Amidst the gentle contours of the Somerset countryside stands a wonderful old and weathered mansion built in the soft, honey-coloured tones of the local limestone. Barely managing to survive a past fraught with financial difficulties, Montacute's future is still by no means guaranteed and continued efforts to bring in revenue are an absolute necessity to save Montacute House from disappearing without trace. Having once been described as "the most beautiful Elizabethan house in England" this would be an unthinkable tragedy for a house embracing such a colourful history.
Built at the end of the 16th century for Sir Edward Phelips, a successful lawyer and politician, this fine house was a symbol, not only of his wealth, but also of his high social standing. It was Sir Edward that gave the opening speech for the prosecution at the trial of Guy Fawkes. When first completed, it must have presented an awesome spectacle, displaying almost a complete wall of windows interlaced with elaborate carved detail, niches and sculptures, and then gracefully roofed with curved gables and slender columned chimneys. Originally, there was a grand gatehouse entrance, set between the remaining pair of domed pavilions, and these buildings would have provided additional accommodation for guests.
Inside Montacute House, Sir Edward's status is again clearly denoted by the extent of the most important room of the time, the long gallery. A spectacular and most impressive area, stretching the entire 172ft (52.1m) from one end of Montacute House to the other, and with a cluster of smaller rooms leading off the gallery at either end. Today this room retains its importance in the 100 historic portraits it now exhibits, as a result of a joint venture between the National Trust and the National Portrait Gallery to draw in additional visitors, thereby increasing revenue.
As Montacute House passed through the generations, few alterations appear to have been made before the 1770s. This was inevitably due to financial restraints, as it is known that most of the fine furniture installed by Sir Edward was sold after the Civil War to pay off debtors. In 1728 Montacute House was said to be in a bad state of neglect resulting from a complex inheritance arrangement. However, extensive restoration work was carried out 50 years later, including the rebuilding of the west front. The height of fashion at this time was to adopt a classical look, but Montacute's fašade is more a combination of Gothic and Renaissance motif work, French in origin, and dating from the early 16th century. Most of this ornamental stonework, including the delightful heraldic beasts keeping watch on the parapets, was bought second-hand following the demolition of another local country house.

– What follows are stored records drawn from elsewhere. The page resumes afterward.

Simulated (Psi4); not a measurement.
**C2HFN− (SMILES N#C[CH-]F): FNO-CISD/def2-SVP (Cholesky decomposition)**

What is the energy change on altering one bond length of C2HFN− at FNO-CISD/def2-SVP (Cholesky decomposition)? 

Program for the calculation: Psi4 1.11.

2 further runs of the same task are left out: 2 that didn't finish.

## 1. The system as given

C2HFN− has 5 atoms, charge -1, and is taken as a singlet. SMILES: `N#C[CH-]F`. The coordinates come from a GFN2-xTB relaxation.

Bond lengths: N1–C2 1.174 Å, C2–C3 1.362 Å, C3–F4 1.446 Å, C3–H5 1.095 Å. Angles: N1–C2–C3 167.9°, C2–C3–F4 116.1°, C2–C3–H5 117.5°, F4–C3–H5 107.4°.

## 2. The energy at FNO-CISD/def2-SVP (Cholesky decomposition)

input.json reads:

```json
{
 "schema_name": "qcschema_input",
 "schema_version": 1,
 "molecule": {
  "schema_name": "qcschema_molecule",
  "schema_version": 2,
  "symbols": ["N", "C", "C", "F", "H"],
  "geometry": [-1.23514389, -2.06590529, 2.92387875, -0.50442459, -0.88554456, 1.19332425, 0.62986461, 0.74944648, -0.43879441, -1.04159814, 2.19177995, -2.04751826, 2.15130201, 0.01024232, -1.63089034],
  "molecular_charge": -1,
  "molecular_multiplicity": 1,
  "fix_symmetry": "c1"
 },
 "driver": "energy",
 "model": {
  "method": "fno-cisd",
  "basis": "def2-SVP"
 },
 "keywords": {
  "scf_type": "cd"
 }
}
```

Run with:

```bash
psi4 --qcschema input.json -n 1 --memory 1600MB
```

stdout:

Two further lean periods during the early 19th and 20th centuries again resulted in Montacute House being stripped of all contents and, following a lease of the property to Lord Curzon and his mistress, Montacute House was finally put up for sale in 1929. By the generosity of Ernest Cook, grandson to the founder of the travel agent group, Montacute House containing only a few family portraits, and Lord Curzon's bath, was presented to the National Trust. Now partly furnished with gifts, bequests and loans, and the gardens beautifully planted out with the help of Vita Sackville-West, it is possible to feel the gradual re-awakening of a house that came so close to being lost forever.